Agenda item

Council Tax and Accounts Receivable 2014/15


The Committee considered a report from the Head of Business Processes on the current status of Council Tax and Accounts Receivable as at 31 December 2014 compared with 31 December 2013. The report gave details of the actions taken by the service to recover the debts, including the number of summonses issued and the Council’s Fair Debt programme.


Responding to comments from Members, regarding the non-payment of debts, the Head of Financial Services stated that every year there was an assessment of the money required to be set aside to fund those debts not settled. In the area of accounts receivable (sundry debtors) there was an amount of around £9m held to meet such debts.
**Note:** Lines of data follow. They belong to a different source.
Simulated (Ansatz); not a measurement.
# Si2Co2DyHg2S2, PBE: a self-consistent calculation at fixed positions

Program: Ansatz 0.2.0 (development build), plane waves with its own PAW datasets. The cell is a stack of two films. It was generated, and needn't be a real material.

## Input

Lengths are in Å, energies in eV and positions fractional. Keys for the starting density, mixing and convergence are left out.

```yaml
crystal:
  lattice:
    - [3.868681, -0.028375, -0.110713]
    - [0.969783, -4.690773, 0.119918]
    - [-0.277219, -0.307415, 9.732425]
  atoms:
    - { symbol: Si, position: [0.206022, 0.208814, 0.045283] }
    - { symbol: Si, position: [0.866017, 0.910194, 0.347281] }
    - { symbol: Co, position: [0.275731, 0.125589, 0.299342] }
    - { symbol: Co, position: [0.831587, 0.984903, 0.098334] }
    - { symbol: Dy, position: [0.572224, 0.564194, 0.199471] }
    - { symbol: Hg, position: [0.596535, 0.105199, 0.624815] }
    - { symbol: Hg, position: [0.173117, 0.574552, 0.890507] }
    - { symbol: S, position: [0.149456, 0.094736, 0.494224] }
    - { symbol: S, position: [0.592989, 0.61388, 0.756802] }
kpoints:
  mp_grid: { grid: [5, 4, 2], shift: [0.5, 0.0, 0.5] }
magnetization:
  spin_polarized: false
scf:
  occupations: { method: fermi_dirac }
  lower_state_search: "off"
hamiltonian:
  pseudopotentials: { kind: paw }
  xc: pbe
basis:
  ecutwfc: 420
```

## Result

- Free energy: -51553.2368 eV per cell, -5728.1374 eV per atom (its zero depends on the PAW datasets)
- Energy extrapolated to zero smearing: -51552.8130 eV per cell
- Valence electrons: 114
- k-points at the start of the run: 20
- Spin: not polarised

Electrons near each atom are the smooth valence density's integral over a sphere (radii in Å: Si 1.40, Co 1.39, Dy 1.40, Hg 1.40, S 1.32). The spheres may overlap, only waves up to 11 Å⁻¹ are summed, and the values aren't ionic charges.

The Head of Business Processes also responded to Members’ questions and made the following comments:


·  With regard to accounts receivable he was looking at bringing in additional staff as the more work done to improve collection the more income would come in.

·  The exercise underway using the external supplier, Capacity Grid, to check that the Single Person Discount was not being abused would realise a potential additional council tax income of £420,000. This was an annual figure which would add to the Council Tax base each year.

·  Terms of engagement were agreed with Capacity Grid through the tender process which included the letters and process to be used. Letters were sent in the Council’s name stating that the Council had information which lead the Council to conclude the claimant was no longer entitled to the Single Person’s Discount. If the claimant agreed that this was the case then the discount was withdrawn if not then the matter was investigated further and claimants could appeal directly to the Council not to Capacity Grid.

·  The process was non-intrusive whilst recognising that the process was that the Authority was verifying a household’s claim to a discount.

·  There were three companies which did the type of work that Capacity Grid were undertaking for the Council and they were awarded the tender in late 2014. The firm was paid based on the numbers they found and the success of this one off exercise would be reviewed and a decision taken as to whether it was done annually.

·  In respect of the numbers of reminders, summonses, liability orders, etc. issued and referred to in the report, he would circulate this information in a tabulated format.

·  He would, in future reports, supply some examples under each directorate in respect of the amount of debt at each recovery stage.

·  He acknowledged a typographical error in one of the figures for the collection of national non-domestic rates but confirmed that the collection rate showed a drop due to the fact that a lot of businesses had now moved to 12 monthly instalments rather than 10.

·  Additional temporary staff would be brought into the Personal Finance Unit  to get assessments back into line and then a view would be established as to whether permanent staffing was too low, too few or adequate.

·  The figures on insolvency were reported to Cabinet in the financial monitoring reports and the minimum debt had to be £1,500, although insolvency was only used as a last resort and might link in to other debtors taking action.


Resolved – That the report be noted.